But the visit also presents an opportunity for the President to speak about issues of policing and race, a topic he's largely skirted in public appearances over the last week.
Trump and his top lieutenants have downplayed the role systemic racism plays in American police departments. But Trump has remained open to certain areas of law enforcement reform and his aides have been in discussions with Sen. Tim Scott, the South Carolina Republican who is spearheading efforts in the Senate on drafting police reform legislation.
In the two weeks since George Floyd's death, senior advisers Jared Kushner and Ja'Ron Smith and other White House officials have held conversations with several criminal justice reform advocates and law enforcement groups to solicit ideas for potential policy action.

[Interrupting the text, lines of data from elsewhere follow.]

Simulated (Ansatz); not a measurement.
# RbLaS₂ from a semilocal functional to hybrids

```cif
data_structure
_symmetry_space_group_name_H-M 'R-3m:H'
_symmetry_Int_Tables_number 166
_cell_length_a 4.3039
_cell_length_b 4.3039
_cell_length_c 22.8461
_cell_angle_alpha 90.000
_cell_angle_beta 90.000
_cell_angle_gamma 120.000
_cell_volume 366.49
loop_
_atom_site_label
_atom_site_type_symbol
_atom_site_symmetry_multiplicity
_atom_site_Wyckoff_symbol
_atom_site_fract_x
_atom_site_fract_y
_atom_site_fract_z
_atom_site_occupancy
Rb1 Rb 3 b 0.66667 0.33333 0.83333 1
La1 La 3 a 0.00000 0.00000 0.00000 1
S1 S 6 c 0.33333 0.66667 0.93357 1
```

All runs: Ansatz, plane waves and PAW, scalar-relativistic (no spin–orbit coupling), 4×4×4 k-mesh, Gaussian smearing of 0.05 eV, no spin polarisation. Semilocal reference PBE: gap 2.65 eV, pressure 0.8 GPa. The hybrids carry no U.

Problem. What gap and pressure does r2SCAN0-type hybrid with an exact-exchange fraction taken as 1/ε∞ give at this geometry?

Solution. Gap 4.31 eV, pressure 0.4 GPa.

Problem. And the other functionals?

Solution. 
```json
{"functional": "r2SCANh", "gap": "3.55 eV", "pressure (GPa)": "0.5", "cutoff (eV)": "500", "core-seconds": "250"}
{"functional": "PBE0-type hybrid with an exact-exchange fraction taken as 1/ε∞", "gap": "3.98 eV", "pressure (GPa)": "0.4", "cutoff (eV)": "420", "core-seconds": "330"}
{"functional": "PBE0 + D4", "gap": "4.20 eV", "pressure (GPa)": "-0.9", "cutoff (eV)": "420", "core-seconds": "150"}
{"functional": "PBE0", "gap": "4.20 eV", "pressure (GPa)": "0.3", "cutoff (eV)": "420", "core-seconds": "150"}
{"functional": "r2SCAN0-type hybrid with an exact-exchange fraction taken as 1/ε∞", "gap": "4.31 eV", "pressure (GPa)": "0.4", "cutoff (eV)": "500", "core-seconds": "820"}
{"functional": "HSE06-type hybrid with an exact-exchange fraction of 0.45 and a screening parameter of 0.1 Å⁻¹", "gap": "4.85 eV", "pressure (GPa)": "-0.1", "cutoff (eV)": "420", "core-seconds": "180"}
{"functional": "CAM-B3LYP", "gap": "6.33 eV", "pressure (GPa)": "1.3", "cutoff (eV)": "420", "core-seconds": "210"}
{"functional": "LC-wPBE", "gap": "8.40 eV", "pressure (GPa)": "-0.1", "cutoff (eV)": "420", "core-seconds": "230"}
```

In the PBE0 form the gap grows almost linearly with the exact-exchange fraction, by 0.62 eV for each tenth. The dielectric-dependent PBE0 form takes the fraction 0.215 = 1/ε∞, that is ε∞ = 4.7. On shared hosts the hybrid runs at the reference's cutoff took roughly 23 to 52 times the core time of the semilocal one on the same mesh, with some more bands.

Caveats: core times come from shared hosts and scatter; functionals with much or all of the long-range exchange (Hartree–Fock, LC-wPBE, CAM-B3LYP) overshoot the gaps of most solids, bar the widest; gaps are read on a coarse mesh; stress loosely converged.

During a roundtable with law enforcement officials on Monday, Trump was "incredibly receptive" to certain reform ideas, according to one participant, Chief Steven Casstevens, president of the International Association of Chiefs of Police.
Casstevens said the roundtable lasted "over an hour" after the press left the room on and that Trump heard from several law enforcement officials about reforms they believe should be implemented -- from creating a national database of police officers who have lost their certification and been fired from certain departments to developing national standards for police officer training and disciplinary action.
"I thought he was incredibly receptive," Casstevens said. "A lot of the topics that we brought up ... I think were enlightening for the President to hear."
Casstevens and others involved in discussions with the White House said there is broadest agreement around the need for developing a national use of force standard for police officers.